We also need to focus on social screens. These include whether or not a company is involved in the production, servicing and sales of cluster munitions and landmines, nuclear weapon systems, child labour, factory farming, tobacco, alcohol, gambling and adult entertainment.
Socially responsible investing looks at either excluding or including less of these companies that are involved in the activities mentioned above in portfolio design.
There are also a few things to consider that you should be seeking in any investment portfolio:
- Broad diversification so that you can capture returns wherever they may come from and minimise any shocks. Own as much of the market as you can.
- Asset allocation. This is probably the single biggest feature of an investment portfolio that you should focus on. An allocation weighted towards growth assets produced higher returns over the longer term along with greater volatility and risk. Growth assets include shares and property. An allocation weighted towards defensive assets produces less volatility and lower returns over the longer term.
- Overweight your portfolio according to assets that are known to deliver superior returns like small companies, value (cheap companies) and profitable companies.
- Focus on what’s important to you. Growth or income?
So we have conflict. Excluding these companies can impact on your diversification and therefore impact on your risk exposure and your long term performance.

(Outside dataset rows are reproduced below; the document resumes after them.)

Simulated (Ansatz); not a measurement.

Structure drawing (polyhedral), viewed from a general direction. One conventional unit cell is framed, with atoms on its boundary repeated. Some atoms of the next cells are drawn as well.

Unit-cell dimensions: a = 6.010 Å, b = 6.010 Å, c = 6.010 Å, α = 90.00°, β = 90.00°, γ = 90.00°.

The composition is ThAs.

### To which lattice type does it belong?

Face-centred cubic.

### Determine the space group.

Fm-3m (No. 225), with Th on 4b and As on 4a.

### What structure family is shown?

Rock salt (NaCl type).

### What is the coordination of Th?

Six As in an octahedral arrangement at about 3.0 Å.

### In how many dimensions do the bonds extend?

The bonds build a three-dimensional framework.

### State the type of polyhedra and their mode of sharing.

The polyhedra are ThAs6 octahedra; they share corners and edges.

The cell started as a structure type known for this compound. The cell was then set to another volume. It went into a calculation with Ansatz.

It becomes really important to get a balance where by your portfolio is excluding and under weighting particular companies yet maintaining maximum exposure to performance and limited to risk.
You can do this by focusing socially responsible metrics within a portfolio. An investment company was able to reduce emissions from its portfolio by 76% outside Australia and by 99.1% from its Australian portfolio.
This screening and under weighting of companies that don’t meet socially responsible criteria also saw improved performance across their developed markets. These include countries like US and UK. This portfolio had slightly more risk in terms of volatility. In developing markets, including countries like China, Brazil and India, the performance was slightly lower as was the risk. When you think about where fossil fuels are being used the most, this would make sense. Developed markets are moving more to renewable energy while developing markets are using a lot of natural resources to provide their energy.
What if you are a property investor? Well, there are all sorts of sustainable practices out there. Have you seen the super home movement? Some of their building require little or no use of the national electricity grid. Homes can be built using recycled materials and are built not to meet the building code, but exceed minimum building requirements. Why would you want to achieve the minimum for your most valuable asset?
So in summary. There are options available to investors without compromising on some important investment fundamentals like diversification, performance and risk.
It really comes down to your preferences, values and goals. Which is what investment have always been about.